Analyzing Customer reviews using text mining to predict their behaviour

Sowmya Vivek
Aug 22, 2018 · 18 min read

Analyzing customer reviews to predict if a customer will recommend the product


Text mining is the process of examining large collections of text and converting the unstructured text data into structured data for further analysis like visualization and model building. In this article, We will utilize the power of text mining to do an in-depth analysis of customer reviews on an e-commerce clothing site.
Customer reviews are a great source of “Voice of customer” and could offer tremendous insights into what customers like and dislike about a product or service. For the e-commerce business, customer reviews are very critical, since existing reviews heavily influence buying decision of new customers in the absence of the actual look and feel of the product to be purchased.

About the data set

The dataset that we will be using for this article is from Kaggle ( and is from a Women’s Clothing E-Commerce site revolving around the reviews written by customers.
This dataset includes 23486 rows and 10 feature variables. Each row corresponds to a customer review, and includes the variables:

  • Clothing ID: Integer Categorical variable that refers to the specific piece being reviewed.
  • Age: Positive Integer variable of the reviewers age.
  • Title: String variable for the title of the review.
  • Review Text: String variable for the review body.
  • Rating: Positive Ordinal Integer variable for the product score granted by the customer from 1 Worst, to 5 Best.
  • Recommended IND: Binary variable stating where the customer recommends the product where 1 is recommended, 0 is not recommended.
  • Positive Feedback Count: Positive Integer documenting the number of other customers who found this review positive.
  • Division Name: Categorical name of the product high level division.
  • Department Name: Categorical name of the product department name.
  • Class Name: Categorical name of the product class name.

Based on the variables, there are several supervised and unsupervised techniques that can could be performed on the above dataset to throw several insights on customer preferences. However, we would limit the scope of this blog only to using text mining extensively to analyze the customer reviews.

We will be using the following techniques to understand various aspects of text mining:

  • Exploratory analysis of text data (Review Text) individually and based on how it impacts the customer decision to recommend the product (Recommended IND)
  • Classification models that are built based on the review text as the independent variable to predict whether a customer recommends a product

Since the objective of the blog is more to understand text mining, the focus will be to understand differences between customers who recommend a product and those who don’t rather than predicting the customer action based on the review. In other words, we will be focusing more on variable importance and coefficient scores of the models than model performance measures.

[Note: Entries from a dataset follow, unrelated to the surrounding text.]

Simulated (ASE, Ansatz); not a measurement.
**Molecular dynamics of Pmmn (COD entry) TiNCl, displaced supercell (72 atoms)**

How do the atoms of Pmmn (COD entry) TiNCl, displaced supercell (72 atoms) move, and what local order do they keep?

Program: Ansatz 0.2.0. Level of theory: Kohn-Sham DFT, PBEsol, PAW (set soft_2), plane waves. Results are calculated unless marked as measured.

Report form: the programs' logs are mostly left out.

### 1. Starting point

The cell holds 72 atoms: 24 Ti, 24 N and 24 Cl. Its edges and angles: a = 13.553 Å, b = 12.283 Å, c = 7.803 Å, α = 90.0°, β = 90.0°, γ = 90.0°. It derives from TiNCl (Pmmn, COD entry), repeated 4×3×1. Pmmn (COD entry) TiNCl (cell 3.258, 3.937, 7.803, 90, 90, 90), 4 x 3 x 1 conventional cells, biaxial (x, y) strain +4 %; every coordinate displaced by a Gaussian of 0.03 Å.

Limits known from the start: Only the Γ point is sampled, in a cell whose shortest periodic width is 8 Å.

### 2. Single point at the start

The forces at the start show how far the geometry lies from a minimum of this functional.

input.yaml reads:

In terms of text mining approaches, there are 2 broad categories

  • semantic parsing where the word sequence, word usage as noun or verb, hierarchial word structure etc matters
  • Bag of words where all the words are analysed as a single token and order does not matter.

Our exercise will only be limited to the “bag of words” approach and will not look into semantic parsing.

High-level approach of the text mining process

STEP1 — Text extraction & creating a corpus

The packages required for text mining are loaded in the R environment:

Once the required packages are installed, the working directory is set and the csv files are read into R:

The argument ‘stringsAsFactors’ is an argument to the ‘data.frame()’ function in R. It is a logical argument that indicates whether strings in a data frame should be treated as factor variables or as just plain strings. For text mining, we typically set it to FALSE so that the characters are treated as strings enabling us to use all the text mining techniques appropriately. It is set to TRUE if we plan to use the variable as a categorical variable

The column Review.Text contains the customer reviews received for various products. This is the focus for our analysis. We will now try to understand how to represent text as a data frame.

  1. First, the review.text is converted into a collection of text documents or “Corpus”.
  2. To convert the text into a corpus, we use the “tm” package in R.
  3. In order to create a corpus using tm, we need to pass a “Source” object as a parameter to the VCorpus method.
  4. The source object is similar to an abstract input location. The source we use here is a “Vectorsource” which inputs only character vectors.
  5. The Review.text column is now converted to a corpus that we call “corpus_review”

STEP2 — Text Pre-processing

The ultimate objective of any text mining process using the “bag-of-words” approach is to convert the text to be analysed to a data frame which consists of the words used in the text and their frequencies. These are defined by the document term matrix (DTM) and the term document matrix (TDM) which we will look into, in the subsequent sections.
To ensure that the DTM and TDM are cleaned up and represent the core set of relevant words, a set of pre-processing activities need to be performed on the corpus. This is similar to the data clean-up done for structured data before data mining. The following are some of the common pre-processing steps:

  1. Convert to lower case — this way, if there are 2 words “Dress” and “dress”, it will be converted to a single entry “dress”

2. Remove punctuation:

3. Remove stopwords: “stopwords” is a very important concept to understand while doing text mining. When we write, the text generally consists of a large number of prepositions, pronouns, conjunctions etc. These words need to be removed before we analyse the text. Otherwise, stopwords will appear in all the frequently used words list and will not give the correct picture of the core words used in the text.There is a list of common stopwords used in English which we can view with this command: stopwords(“en”)

We might also want to remove custom stopwords based on the context of the text mining. These are words specific to the dataset that may not add value to the text.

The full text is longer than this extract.